I Am Because You Are - Reservoir Church
Image Map
Image Map

sermons

Earth- Lent: A Spring Season

I Am Because You Are

Steve Watson

Mar 05, 2023

The other week during the school vacation, I got to take a road trip with my 16 year old John. 

If you ever get to take a road trip with a teenager, do that. Because the world is a beautiful place, and it’s so fun to travel around with someone who hasn’t seen as much of it yet. And teenagers are often learning to drive, and if teaching a teenager to drive is five parts terrifying, then it’s also like 10 parts great because you’re watching them do it, and they’re actually listening to you. Like really listening, hanging on every word you say listening, and you talk but you also just sit there, and this person is actually driving you around for a change. And then there’s something about all the conversation you have when for hours, there are no distractions and there’s nowhere else to go. 

Anyway, it was a great time.

But as I said, John is 16, and he is our youngest. Grace and I had three kids kind of fast, and even though that seems like yesterday, now they are 16, 18, and 20, and they are all starting to find their way in the world.

In the case of John, we were road tripping because we were looking at a few colleges that he might consider applying to. 

Now when you are sending your kid out into the world, a lot of weird things happen to you. I mean, part of me is pumped, like: get going, kids. Leave home. I believe in them. I’m excited to see what choices they make and all the ways they’ll make us proud and make themselves proud. And now and then, I have thought, hey, we’re going to have more space soon where we live, and more time, and more freedom. And sometimes that seems pretty great. Get going, kids. You can do it. But then of course, sometimes that letting go is terrifying. And I felt a little bit of all of that on this trip. Get going, John. But also, stay here, don’t go!

This time isn’t just a weird time for a parent, though. It’s a weird time to be a teenager too, isn’t it? 

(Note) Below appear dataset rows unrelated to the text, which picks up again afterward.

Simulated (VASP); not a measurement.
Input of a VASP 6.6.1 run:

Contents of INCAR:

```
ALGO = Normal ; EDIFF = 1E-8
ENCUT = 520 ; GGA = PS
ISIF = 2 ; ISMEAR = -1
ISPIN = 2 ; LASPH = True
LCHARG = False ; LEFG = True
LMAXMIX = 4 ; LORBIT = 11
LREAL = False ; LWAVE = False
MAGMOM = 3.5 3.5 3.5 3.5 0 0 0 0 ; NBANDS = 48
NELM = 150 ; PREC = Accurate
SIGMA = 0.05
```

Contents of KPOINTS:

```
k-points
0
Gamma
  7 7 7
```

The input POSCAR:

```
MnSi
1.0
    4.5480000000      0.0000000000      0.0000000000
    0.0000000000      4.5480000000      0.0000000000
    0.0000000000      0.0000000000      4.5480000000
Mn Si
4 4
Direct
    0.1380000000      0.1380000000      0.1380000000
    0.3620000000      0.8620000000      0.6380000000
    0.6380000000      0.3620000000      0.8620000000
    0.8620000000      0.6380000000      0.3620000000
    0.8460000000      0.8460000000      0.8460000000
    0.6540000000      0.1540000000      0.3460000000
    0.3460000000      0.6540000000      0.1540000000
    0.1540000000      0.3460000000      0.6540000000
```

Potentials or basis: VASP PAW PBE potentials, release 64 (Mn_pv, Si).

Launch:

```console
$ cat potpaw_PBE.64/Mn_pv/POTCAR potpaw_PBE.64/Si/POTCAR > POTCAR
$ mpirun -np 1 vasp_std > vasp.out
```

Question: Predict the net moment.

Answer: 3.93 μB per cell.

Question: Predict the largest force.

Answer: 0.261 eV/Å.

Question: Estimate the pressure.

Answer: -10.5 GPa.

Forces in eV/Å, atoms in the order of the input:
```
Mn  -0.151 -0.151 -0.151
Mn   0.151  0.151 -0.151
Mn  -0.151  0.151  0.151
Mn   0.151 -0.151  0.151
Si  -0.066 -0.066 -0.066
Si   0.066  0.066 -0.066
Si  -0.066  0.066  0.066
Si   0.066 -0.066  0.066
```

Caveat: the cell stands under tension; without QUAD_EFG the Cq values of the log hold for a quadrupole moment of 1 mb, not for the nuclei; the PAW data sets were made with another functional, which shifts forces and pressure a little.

I mean, the world has always been telling our teens: go out into the world, it’s time for you to grow up, while also telling them: it’s scary out there, watch out, be careful! And man, have we said that to our teens a lot in recent years, telling them: you can’t go to school, it’s shut down. Actually, you can’t go anywhere. And we wonder that they seem stressed out these days. 

And then for our kids that go on to higher education, the messages the colleges give them are a little weird too. We got this college brochure and in big letters on the front, it just said:

It’s all about you.

It’s all about you.

I think this was supposed to be encouraging, exciting. Like it’s your time to make choices. It’s your time to live how you want, study what you want, pursue your dreams.

“It’s all about you.”

It’s supposed to sound liberating, I guess, but I think it’s not.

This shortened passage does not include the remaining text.